Here’s a quick summary of what lawmakers are debating in the final weeks of session.

Historically, local governments have made most of the decisions about what can be built, and where.

But, in recent years, Democrats and Gov. Polis have proposed some mandatory changes to how cities grow. Their initial effort failed last year with the collapse of SB23-213, a sweeping proposal that had aimed to force widespread changes in zoning rules.

This year, they’re trying to pass a series of smaller measures instead.

Denser housing near buses and trains



HB24-1313 would force perhaps the biggest change. It would strongly push cities to allow denser development near their bus and rail lines.

The state would assign each city a housing goal, based on how many high-frequency bus and train lines cross the area. The city would then have to change its zoning to ensure a certain number of housing units can be built in areas near the transit lines.

Originally, the proposal would have penalized noncompliant cities by taking away their money from the Highway Users Tax Fund — one of the most controversial parts of the measure. But the bill’s sponsors said they would remove that provision.

Allowing “granny flats” or ADUs



HB24-1152 would force cities to allow more homeowners to build smaller secondary residences — also known as accessory dwelling units or ADUs — on their property.

The bill would set requirements for cities, saying that ADUs should generally be permitted wherever single-family homes are allowed and that cities must allow them to be a reasonable size.

Status: Passed the House and its first committee in the Senate.

Eliminating parking requirements



In many cities, new development has to include a certain number of parking spaces. In Thornton , for example, apartment units must have one parking spot for every 500 square feet of living space — up to three spots for a single apartment.

These requirements are known as “parking minimums,” and critics say they lead to money and land being gobbled up by parking lots — rather than new housing.

HB24-1304 would ban the use of parking minimums. Instead, developers could decide how much parking to include in a new project. Critics argue this could lead to a shortage of parking in areas that rely on cars.

Supporters counter that developers still have to include enough parking to make their buildings appealing to tenants — and the banks that fund development also set their own requirements for parking.

Planning for growth



SB24-174 is a bipartisan measure, and it’s being run by two lawmakers who posed challenges to last year’s big land-use bill: Sen. Barbara Kirkmeyer (R) and Sen. Rachel Zenzinger (D).

Instead of rewriting zoning rules at the state level, the pair want Colorado communities to develop their own “local housing needs assessment” as well as housing action plans to meet those needs. Those reports would feed into a statewide needs assessment.

Both the state and local assessments would be repeated every six years. The bill includes financial incentives for local governments that publish and make progress on their housing action plans.

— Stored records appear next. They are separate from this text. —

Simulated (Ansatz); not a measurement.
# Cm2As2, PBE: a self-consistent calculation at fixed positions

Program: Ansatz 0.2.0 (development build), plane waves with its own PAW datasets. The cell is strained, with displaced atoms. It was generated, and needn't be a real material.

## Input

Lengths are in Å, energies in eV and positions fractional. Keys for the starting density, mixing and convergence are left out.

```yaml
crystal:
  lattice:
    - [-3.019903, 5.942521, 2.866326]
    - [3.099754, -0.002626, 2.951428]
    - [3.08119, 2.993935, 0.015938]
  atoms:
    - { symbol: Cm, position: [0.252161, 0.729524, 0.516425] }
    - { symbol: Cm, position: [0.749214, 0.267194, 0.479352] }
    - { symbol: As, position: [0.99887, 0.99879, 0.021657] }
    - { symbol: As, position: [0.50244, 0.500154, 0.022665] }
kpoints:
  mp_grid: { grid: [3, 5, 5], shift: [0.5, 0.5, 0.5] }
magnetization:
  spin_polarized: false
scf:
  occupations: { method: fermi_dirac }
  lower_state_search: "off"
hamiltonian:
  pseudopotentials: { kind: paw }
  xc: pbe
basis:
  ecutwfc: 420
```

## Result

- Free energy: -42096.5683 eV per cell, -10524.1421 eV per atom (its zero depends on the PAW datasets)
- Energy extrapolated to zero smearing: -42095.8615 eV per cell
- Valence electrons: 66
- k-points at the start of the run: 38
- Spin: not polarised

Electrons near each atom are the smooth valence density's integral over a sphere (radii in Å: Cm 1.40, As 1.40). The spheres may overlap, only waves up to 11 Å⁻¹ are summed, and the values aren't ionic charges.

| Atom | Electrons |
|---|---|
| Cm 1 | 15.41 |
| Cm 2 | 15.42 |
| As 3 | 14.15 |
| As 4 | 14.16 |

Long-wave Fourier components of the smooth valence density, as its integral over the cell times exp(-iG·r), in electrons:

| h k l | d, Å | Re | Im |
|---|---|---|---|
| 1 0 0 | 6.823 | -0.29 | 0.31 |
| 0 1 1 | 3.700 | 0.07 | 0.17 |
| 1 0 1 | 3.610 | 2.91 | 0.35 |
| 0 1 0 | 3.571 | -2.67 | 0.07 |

While much of this year’s focus is on boosting market-rate development, the state is still working on the supply of designated affordable housing too. These are units where prices are regulated and only people with lower incomes can rent or buy.

Right of first refusal



HB24-1175 would give local governments the first chance to buy certain affordable housing buildings when they are sold. If the local entity can match the best offer on a building, it gets to buy it. The right only applies to buildings that took advantage of tax credits and other government benefits to create affordable housing. This “right of first refusal” would expire in 2030.

The bill would also require sellers to give advance notice when putting certain older apartment buildings on the market. Critics say it’s an impingement on property owners’ rights. Gov. Jared Polis vetoed a much broader version of the proposal last year.

Applies to: The right of first refusal applies to affordable housing buildings with five or more units. The more general notification requirements apply to buildings with 15 to 100 units that are at least 30 years old.

More tax funding



HB24-1434 would expand funding for affordable housing developments, allowing the Colorado Housing and Finance Authority to distribute an additional $768 million of tax credits over eight years to subsidize affordable projects. This would reduce general fund revenue and cut into TABOR surplus dollars.

Process tweaks



HB24-1308 would create new rules for how the state Division of Housing handles applications for affordable housing funding programs, among other changes.

Progressive Democrats are especially focused on creating new legal protections for renters and others. They struggled last year to pass some key priorities on this front through the Senate, but have regrouped to try again.

“For cause” evictions



HB24-1098 would force landlords to offer lease extensions in many cases, giving tenants a better chance at renewing their leases. A similar but broader bill died amid Democratic infighting in 2023. Landlords said this policy would prevent them from breaking up with bad tenants, while proponents said it would keep landlords from forcing someone out of housing without a good reason.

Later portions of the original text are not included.